A famous hymn made all the difference by lifting their spirits together.
Posted in , Oct 2, 2018
In this world is darkness, so let us shine—You in your small corner and I in mine.
I wasn’t totally surprised the lyrics to my favorite hymn, “Jesus Bids Us Shine,” popped into my head at that particular moment. They often ran through my mind. No, what surprised me was that I wasn’t just thinking the words. I was singing them out loud. Even stranger, I was singing them out loud on the phone to a man I’d never actually met.
It was the spring of 1989. I was working for the vice president of an engineering company in Scarborough, Ontario. Part of my job was communicating with our suppliers, and I got to know some of them quite well through our phone conversations. My favorite calls came from a guy named Thurman.
He phoned once a week from Houston. I always knew it was him because of his Texas twang. We joked about the differences in weather between Texas and Ontario. He asked me about my job, and I asked him about his elderly mother. We were more than 1,500 miles apart, but I felt close to him somehow. Our conversations left me feeling upbeat and recharged.
When he called on that warm spring morning, I could tell business wasn’t the first thing on his mind.
“How’s your mother doing?” I asked, following a hunch.
“Not so well.” He sounded so downhearted. He said he was going out of town on business and worried about leaving her.
“Why don’t you bring her with you?” I said.
Dead silence. Now I’d done it, poking my nose in where it didn’t belong.
“You know what,” he said, “that might be just the thing she needs. It could really lift her spirits.”
“Exactly,” I said. “Maybe you two could visit Ontario someday. It’s lovely in the spring.”
I have no idea what got into me, but that’s when I started singing the first verse of “Jesus Bids Us Shine.” I finished and Thurman didn’t say anything. I never talked about my faith at work.
“Thank you,” he finally said.
That was my last phone call to Thurman. Shortly afterward I left the engineering company and moved to another city to look after my father, who had become incapacitated. I thought about Thurman every so often, wondering if he ever did take that trip with his mother. I was beginning to appreciate what a caregiver goes through.
Two years later, I went back to Scarborough for a wedding. I stayed with a friend. We went to the grocery store to buy a few things. A familiar voice stopped me in my tracks.

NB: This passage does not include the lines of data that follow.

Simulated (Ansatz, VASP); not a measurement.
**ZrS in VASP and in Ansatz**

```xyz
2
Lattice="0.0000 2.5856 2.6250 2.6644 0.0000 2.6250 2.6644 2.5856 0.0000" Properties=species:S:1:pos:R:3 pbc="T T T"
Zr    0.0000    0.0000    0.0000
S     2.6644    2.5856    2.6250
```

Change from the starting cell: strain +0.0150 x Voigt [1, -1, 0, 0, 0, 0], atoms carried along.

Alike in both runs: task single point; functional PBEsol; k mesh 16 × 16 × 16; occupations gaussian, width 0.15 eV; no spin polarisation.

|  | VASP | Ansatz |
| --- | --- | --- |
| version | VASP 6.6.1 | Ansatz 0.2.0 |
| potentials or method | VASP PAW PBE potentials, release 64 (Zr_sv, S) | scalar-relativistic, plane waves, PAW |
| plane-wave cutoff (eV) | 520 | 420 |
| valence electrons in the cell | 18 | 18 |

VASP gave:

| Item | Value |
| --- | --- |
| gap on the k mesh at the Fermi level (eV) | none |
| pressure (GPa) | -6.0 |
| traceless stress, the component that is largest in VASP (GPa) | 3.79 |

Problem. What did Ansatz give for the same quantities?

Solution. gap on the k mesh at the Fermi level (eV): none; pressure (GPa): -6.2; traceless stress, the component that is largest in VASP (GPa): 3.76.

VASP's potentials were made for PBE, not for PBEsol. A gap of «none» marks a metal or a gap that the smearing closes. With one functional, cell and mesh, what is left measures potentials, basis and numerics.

That Texas twang... I listened for a moment, then followed the voice around the corner to the next aisle. An elderly woman walked beside a tall man pushing a cart. She reached for something on a shelf and several cans tumbled to the floor. One rolled all the way down the aisle and up against my foot. I picked it up and walked over to hand it to the man.
“Here you go.”
“Thank you,” he said. He seemed a bit flustered, and I helped him pick up the other fallen cans.
“Thurman?” I asked.
He paused. His face broke out in a smile and he burst into song. “You in your small corner and I in mine...”
I laughed and joined him on the last note. “You have a beautiful voice!” I said.
Thurman’s mother spoke up. “He used to sing in the church choir, but I hadn’t heard a note from him in years, not since some bad breaks and setbacks. Then one day he came home from work singing that song. A few weeks after that, he started coming back to church and it’s made all the difference.”
Thurman nodded and talked a bit about the past two years. He and his mother had started traveling together and eventually made their way to Toronto. He’d stopped by Scarborough to see colleagues and was disappointed to hear I’d moved away.
“I wanted to tell you I took your advice, but I couldn’t find you!”
“Someone made sure you did,” I said. The same one, on a spring day, who put that song in my heart.
This story first appeared in the April/May 2017 issue of Mysterious Ways magazine.